And Anthony Tommasini recommends changes to the audition process in his article, To Make Orchestras More Diverse, End Blind Auditions.
TODAY’S ALMANAC:
On this date in 1937, French composer, conductor and organist Gabriel Pierné died in Ploujean, Brittany. As organist, he succeeded César Franck at the Basilica of Ste-Clotilde. As conductor, he made an early name for himself by conducting the premiere of Stravinsky’s Firebird ballet with the Ballets Russes. We mostly know the ballet in the form of an orchestral suite, but here’s a 2003 performance by the National Ballet of Canada that makes use of a recording by the Kirov Theatre Orchestra led by Valery Gergiev.
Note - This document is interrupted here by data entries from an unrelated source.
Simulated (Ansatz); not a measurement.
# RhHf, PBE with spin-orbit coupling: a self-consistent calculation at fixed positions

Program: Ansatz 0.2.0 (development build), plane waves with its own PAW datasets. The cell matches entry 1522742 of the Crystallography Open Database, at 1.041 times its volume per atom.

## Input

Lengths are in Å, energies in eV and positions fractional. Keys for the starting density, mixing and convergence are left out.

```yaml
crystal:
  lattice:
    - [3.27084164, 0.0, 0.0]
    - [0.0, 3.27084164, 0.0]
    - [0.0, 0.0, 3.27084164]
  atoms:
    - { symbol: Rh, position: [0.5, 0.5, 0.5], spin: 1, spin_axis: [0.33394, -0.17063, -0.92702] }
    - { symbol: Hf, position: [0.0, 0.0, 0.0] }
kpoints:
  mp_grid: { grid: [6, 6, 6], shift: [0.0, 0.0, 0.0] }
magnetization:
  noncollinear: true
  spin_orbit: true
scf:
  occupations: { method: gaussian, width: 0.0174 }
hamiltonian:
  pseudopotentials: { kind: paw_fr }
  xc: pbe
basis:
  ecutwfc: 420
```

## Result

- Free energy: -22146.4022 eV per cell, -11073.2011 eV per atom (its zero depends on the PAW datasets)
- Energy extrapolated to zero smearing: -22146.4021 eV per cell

And on this date in 1935, American composer Peter Schickele was born in Ames, Iowa. Schickele’s alter ego was the ill-fated composer P.D.Q. Bach (1807–1742?, the 21st of Johann Sebastian Bach’s 20 children, and his only-forgotten son). Act fast and watch this program of music by both of his personas performed yesterday evening on Chamber Music Northwest’s Virtual Summer Festival (it’s only available until 11:59 pm on Friday, July 17. Program book here).
Here’s another much earlier performance where Schickele and Itzhak Perlman meet up at a Boston Pops concert led by John Williams. A third video preserves a performance at the Cleveland Institute of Music in 2008 featuring Eric Charnofsky (banned instruments) and Zahari Metchkov (piano) playing P.D.Q.’s Erotica Variations.